Eric Clapton: Old Sock


Eric Clapton has spent the better part of his solo career populating his albums with the material written by composers he admires. It would be safe thinking Clapton would devote the debut recording on his own label with a clutch of self-penned tunes, however on Old Sock, Slowhand continues in the vein of standards he mined on its predecessor Clapton.

In decidedly middle-of-the-road charts, “The Folks Who Live on the Hill” by Jerome Kern and Oscar Hammerstein, plus George Gershwin’s “Our Love Is Here to Stay,” derive from a generation parallel to, but decidedly different than, the blues figures that first inspired Clapton, such as Freddy King. Such numbers are also a far cry from the refreshingly simple reggae-sourced material that provides the other major stylistic theme to this 21st album of EC’s. Taj Mahal’s “Further On Up the Road,” as well as original Wailer Peter Tosh’s “Till Your Well Runs Dry” reaffirms the relaxed tone as represented in sunny relaxed visage of the cover portrait. The archetypal guitar hero is not creating truly compelling listening here, polished and professional though it may be.

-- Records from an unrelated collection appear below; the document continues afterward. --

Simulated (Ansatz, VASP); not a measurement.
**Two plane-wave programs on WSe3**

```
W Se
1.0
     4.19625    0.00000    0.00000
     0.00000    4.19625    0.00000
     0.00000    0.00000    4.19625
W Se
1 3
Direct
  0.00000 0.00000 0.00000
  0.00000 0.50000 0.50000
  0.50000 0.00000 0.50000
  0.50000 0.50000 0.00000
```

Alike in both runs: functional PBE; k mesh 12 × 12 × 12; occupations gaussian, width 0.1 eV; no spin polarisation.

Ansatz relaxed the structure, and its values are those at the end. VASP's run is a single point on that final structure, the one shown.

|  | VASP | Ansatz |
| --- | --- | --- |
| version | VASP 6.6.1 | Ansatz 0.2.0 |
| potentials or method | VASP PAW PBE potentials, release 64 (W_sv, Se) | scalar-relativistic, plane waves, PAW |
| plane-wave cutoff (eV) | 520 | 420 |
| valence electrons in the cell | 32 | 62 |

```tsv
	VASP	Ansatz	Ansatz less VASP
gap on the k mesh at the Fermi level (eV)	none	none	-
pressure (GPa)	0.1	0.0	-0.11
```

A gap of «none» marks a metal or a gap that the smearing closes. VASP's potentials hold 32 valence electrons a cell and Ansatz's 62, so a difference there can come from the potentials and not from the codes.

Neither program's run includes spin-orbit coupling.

But then again Clapton’s main instrument in the studio is now his voice and it’s undeniable he’s grown as a singer when listening to his collaboration with Paul McCartney on “All of Me.” “Born to Lose” reaffirms that evolution too, but that track might fare better if there was some sense of (at least partly) tongue in cheek, but the dobro-decorated amble of this recording carries no deep level of feeling. The chorale-drenched waltz of Leadbelly’s “Goodnight Irene” doesn’t sound very passionate either and while the guitar playing is earmarked with Clapton’s customary simplicity, it’s too restrained for its own good.

Multiple producing credits on Old Sock suggest Eric Clapton would really benefit, rather than endanger, his commercial appeal, by collaborating a single outside producer, not to mention a streamlined unit of accompanying musicians. Such a project, compositions of his own or otherwise, may not necessarily be conceived to appeal to the rock/blues listeners who will no doubt dote on “Gotta Get Over” and late British guitarist Gary Moore’s “Still Got The Blues” (where Clapton’s guitar takes prominence but ultimately defers to an orchestra), but such a focused approach might at least clarify the core audience of the man once referred to as “God.”